9/19/2008

Walkie Talkies

I think I got bit by something a couple of days ago. When at the apple orchard, I wanted to scratch my ankle and noticed a blushed spot on it and a zit looking thing. It really hurts, but has not really changed much. 

We went to an apple orchard in a college town about an hour away on Wednesday. I went with the friend who went with me to the pumpkin patch last year and the Girl broke her boy's arm. No arms were broken this time, thankfully. My friend has four kids (she is also the one I went to the Renwick Gallery with---Smithsonian) and does so well with them. I am always impressed. I about lose my top whenever the Oldest and I are in the same enclosed space, but it helped that we were out in the open picking apples with a huge pole with a net on it. Eraser Eater kept whining too. At one point he stomped away and whimpered something, I can't remember, and I almost took a huge apple and pelted him with it. If I could aim. If I could actually hit my target, which is never something I am so fortunate to accomplish. 

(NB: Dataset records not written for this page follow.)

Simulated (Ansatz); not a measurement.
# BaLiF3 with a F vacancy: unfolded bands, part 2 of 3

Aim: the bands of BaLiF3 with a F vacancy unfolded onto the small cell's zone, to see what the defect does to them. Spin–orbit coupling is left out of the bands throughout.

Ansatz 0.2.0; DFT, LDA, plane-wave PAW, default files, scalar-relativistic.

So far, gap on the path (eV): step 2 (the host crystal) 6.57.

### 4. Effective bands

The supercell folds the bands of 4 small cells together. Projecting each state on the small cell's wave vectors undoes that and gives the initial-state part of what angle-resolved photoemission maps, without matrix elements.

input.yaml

But the coolest thing EVER was that my friend just deals with the fact that I don't have a cell phone. I know. Aren't I just totally not with it? I feel like a baby boomer staring at an ipod whenever I put a cell phone in my hands. "Here," someone says to me, "just use my cell phone." 

Just use your cell phone? You are assuming I know how to use it? I don't know how to use squat. So---imagine my hearty laughter when my friend pulls out her walkie-talkies. "Here," she said without flinching, "we can use them up to five miles apart." Roger

During the hour drive I followed her van all the way to the orchard. I had the walkie talkie on my passenger's seat. We passed a winery. "We may need to stop there," the walkie-talkie croaked from the seat. 

I picked it up. "Why?" I said, while pushing the button I was supposed to push if I wanted to talk, feeling highly ridiculous.

"On the way back," it said back to me surrounded in distortion,"they would have to give us a lot of samples!"

The other day my friend was telling me that only white people wear New Balance shoes (which is my sneaker of choice for running) and it struck me suddenly when we drove by a New Balance store. I had never seen one before. I picked up the walkie-talkie to tell her that we just passed a white people store but the stupid contraption just kept beeping at me so I threw it away from me in horror, back on to the passenger's seat. I felt like a caveman struck by the fear of seeing fire for the first time. It is a flipping walkie-talkie. I picked it up. I threw it in the back seat. 

"Here," I shouted at the Oldest, playing his intendo, "you figure this thing out."

11 comments:

Jen - Queen of Poo said...

Honey, Sweetie, when you get angry you "blow your top" or you "lose your head". Losing your top has a whole other meaning. ;-)

Interesting picturing that happening in an apple orchard. lol

R said...

LOL!!! I always get idioms wrong, no matter what. The Professor laughed at me one time because I said something was "better than sliced pie".

Should I change It? Should I just leave it for effect?

Jen - Queen of Poo said...

You should TOTALLY leave it. It's part of what makes you so adorable.

Mrs. Sinta said...

My walking shoes are New Balance, and I love them. I would wear them with a dress if Abby would let me.

I hate technology.

Doozie said...

I purchased a pair of NB for 80 bones when I was walking. I still have them. And what I'm trying to say is that I am no longer walking. Instead, I am sitting on my rear end, and I am searching my itunes for the song : I wanna be a cowboy, and you can be my cowgirl......riding on a chuck wagon...following my man...his name is Ted, can you believe that?

ok


thats enough, tell me who sings that

Doozie said...

do NOTTTTTTTTTTTTTTTTttt
cheat and google it!!!


you oughta know this!!!

Whistle Britches said...

apple pelting: wrong!
funny but wrong!

R said...

I can't remember, Doozie. I would have to google it.

How about 99 Red Baboons.

Anonymous said...

There's a book for all you people who are afraid of technology. It's called Zen Computer. Actually, I just think it's for you. I haven't read it.

R said...

Thanks Alisa, but I am ok in my ignorance.

And Joe, really nice, but no thanks. It doesn't help, I am a lost cause, dude.

Anonymous said...

Jade & I took a trip up north and used walkie-talkie - it made the trip more fun! She thought her daughter had a dirty diaper but then realized we were just passing Lewiston! Dave was at home babysitting Midge for us - ha!